IET states that reform of the UK energy market may not be fast enough

December 18th, 2010 by The Institution of Engineering and Technology

The UK needs to largely de-carbonise its electricity generation while maintaining security of supply. It must do both in the way that is most affordable for consumers.

The risk of interruptions to energy supplies is rising as older coal and nuclear power stations are closed down. Ten years sounds like a long time, but the scale of this change is vast and the rate of investment by the private sector in energy infrastructure needs to be rapidly stepped up.

There are a number of admirable elements to the announcement today. Professor Roger Kemp from the Institution of Engineering and Technology said: “Clearly, the cheapest electricity is the energy you don’t need to generate so we are pleased that Secretary of State for Energy and Climate Change Chris Huhne made reference to novel measures to reward customers for their participation in smoothing out the peaks in electricity demand. The IET has long maintained that in a true level playing field all such approaches should be given equal weight.

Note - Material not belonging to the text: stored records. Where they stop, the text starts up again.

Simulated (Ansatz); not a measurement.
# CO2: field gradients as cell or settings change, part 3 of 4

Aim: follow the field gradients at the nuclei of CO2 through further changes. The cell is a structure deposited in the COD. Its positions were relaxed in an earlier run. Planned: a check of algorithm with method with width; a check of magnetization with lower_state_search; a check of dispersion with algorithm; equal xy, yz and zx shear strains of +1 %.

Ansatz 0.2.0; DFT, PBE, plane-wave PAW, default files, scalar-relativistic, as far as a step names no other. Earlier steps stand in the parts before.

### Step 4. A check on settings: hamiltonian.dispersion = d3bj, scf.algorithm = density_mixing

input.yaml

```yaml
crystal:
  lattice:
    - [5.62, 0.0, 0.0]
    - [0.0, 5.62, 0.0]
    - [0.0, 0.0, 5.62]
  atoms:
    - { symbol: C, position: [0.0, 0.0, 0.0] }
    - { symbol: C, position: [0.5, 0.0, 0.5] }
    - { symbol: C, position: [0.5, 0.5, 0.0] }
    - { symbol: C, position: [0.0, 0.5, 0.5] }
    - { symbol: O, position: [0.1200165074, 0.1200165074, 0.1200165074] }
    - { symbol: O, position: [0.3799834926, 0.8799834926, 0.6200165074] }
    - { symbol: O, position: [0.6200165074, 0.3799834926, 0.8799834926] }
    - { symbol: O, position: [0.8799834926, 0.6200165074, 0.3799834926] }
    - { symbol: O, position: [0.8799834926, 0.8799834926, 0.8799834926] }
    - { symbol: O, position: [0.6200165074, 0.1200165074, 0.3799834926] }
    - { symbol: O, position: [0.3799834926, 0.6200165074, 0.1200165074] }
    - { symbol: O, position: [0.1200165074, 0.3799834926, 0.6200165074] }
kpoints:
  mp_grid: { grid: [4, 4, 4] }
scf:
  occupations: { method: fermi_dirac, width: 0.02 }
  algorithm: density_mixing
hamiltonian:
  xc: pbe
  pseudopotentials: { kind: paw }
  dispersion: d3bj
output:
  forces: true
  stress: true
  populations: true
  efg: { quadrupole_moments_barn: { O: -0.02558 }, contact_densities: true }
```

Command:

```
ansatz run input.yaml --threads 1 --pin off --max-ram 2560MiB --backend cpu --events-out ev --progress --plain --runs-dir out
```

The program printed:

“It would appear that the announcement is a serious step towards meeting the energy challenges facing Britain, but the devil will be in the detail. The degree of all party consensus is encouraging as it means that debate can focus on the all important technical and practical details.

“It is vital that engineering issues around plant performance, deployment rates, the opportunities in new technology, and the future development of a smart grid are fully recognised in order to ensure that the measures deliver the desired results and at the least cost to the public.”

The IET looks forward to representing the engineering issues in the implementation of these changed arrangements to Government.